You are viewing a plain text version of this content. The canonical link for it is here.
Posted to user@spark.apache.org by Tobias Pfeiffer <tg...@preferred.jp> on 2014/12/18 10:43:03 UTC
Semantics of foreachPartition()
Hi,
I have the following code in my application:
tmpRdd.foreach(item => {
println("abc: " + item)
})
tmpRdd.foreachPartition(iter => {
iter.map(item => {
println("xyz: " + item)
})
})
In the output, I see only the "abc" prints (i.e. from the foreach() call).

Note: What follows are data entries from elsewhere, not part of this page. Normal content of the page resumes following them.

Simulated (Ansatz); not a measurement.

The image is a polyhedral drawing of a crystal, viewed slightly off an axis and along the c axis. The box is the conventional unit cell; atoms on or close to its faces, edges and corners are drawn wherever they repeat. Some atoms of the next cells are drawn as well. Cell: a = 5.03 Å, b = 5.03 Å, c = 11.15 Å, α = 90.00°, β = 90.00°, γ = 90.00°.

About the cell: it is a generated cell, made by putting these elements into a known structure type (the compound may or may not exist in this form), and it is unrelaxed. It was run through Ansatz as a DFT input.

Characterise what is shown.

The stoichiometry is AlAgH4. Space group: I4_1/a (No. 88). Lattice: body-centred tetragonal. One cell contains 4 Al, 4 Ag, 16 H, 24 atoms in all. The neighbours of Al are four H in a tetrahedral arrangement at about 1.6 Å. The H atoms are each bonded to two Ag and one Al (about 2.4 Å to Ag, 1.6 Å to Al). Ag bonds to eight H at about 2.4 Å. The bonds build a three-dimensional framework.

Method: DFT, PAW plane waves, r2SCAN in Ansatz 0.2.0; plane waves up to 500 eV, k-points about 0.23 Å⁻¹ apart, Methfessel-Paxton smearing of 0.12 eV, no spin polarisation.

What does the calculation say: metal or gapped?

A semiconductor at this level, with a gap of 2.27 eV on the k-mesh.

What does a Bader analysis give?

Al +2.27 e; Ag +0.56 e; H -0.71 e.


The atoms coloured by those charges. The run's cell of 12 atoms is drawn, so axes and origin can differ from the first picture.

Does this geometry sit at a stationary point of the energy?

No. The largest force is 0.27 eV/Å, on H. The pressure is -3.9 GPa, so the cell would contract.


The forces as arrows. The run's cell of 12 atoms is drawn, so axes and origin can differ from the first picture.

(The result is the same also if I exchange the order.) What exactly is the
meaning of foreachPartition and how would I use it correctly?
Thanks
Tobias
Re: Semantics of foreachPartition()
Posted by Tobias Pfeiffer <tg...@preferred.jp>.
Hi again,
On Thu, Dec 18, 2014 at 6:43 PM, Tobias Pfeiffer <tg...@preferred.jp> wrote:
>
> tmpRdd.foreachPartition(iter => {
> iter.map(item => {
> println("xyz: " + item)
> })
> })
>
Uh, with iter.foreach(...) it works... the reason being apparently that
iter.map() returns itself an iterator, is thus evaluated lazily (in this
case: never), while iter.foreach() is evaluated immediately.
Thanks
Tobias